Child abandonment is the practice of relinquishing interests and claims over one's offspring in an extralegal way with the intent of never again resuming or reasserting them. Causes include many social and cultural factors as well as mental illness. An abandoned child is called a foundling (as opposed to a runaway or an orphan). Baby dumping refers to parents abandoning or discarding a child younger than 12 months in a public or private place with the intent of disposing of them. It is also known as rehoming in cases of failed adoptions.

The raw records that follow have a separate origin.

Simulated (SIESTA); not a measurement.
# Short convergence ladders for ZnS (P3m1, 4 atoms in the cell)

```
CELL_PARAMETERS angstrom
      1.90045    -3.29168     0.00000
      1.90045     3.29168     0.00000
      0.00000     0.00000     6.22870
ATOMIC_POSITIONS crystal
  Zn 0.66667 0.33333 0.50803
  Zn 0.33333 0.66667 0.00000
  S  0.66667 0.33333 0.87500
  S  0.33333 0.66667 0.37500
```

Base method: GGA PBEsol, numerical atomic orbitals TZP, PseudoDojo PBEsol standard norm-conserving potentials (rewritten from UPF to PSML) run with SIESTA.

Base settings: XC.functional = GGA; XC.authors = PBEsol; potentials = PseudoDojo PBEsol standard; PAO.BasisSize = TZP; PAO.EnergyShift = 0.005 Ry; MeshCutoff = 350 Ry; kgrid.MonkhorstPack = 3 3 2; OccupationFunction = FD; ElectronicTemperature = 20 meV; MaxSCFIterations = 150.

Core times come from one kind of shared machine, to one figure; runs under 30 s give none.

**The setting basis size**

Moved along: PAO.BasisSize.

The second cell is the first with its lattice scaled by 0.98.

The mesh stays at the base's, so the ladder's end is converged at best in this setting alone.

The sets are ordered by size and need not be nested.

Poverty is often a root cause of child abandonment. People in cultures with poor social welfare systems who are not financially capable of taking care of a child are more likely to abandon them. Political conditions, such as difficulty in adoption proceedings, may also contribute to child abandonment, as can the lack of institutions, such as orphanages, to take in children whom their parents cannot support.
Another common reason for baby dumping is teenage pregnancies. Pregnant teenagers experience problems during and after childbirth due to social and psychological distress. Regardless of age, parents may abandon a child because they are unprepared to raise them.
Other reasons include unpreferred gender, appearance, or other characteristics of the child as well as mental or physical handicaps of the child.
Education, family planning, government support, and post-natal services and support for motherhood are available tools for reducing this problem.
Historically, many cultures practiced abandonment of infants, called "infant exposure." Although such children would survive if taken up by others, exposure is often considered a form of infanticide—as described by Tertullian in his Apology: "it is certainly the more cruel way to kill... by exposure to cold and hunger and dogs."
Similarly, there have been instances of homicidal neglect by confinement of infants or children such as in the affair of the Osaka child abandonment case or the affair of 2 abandoned children in Calgary, Alberta, Canada by their mother Rie Fujii.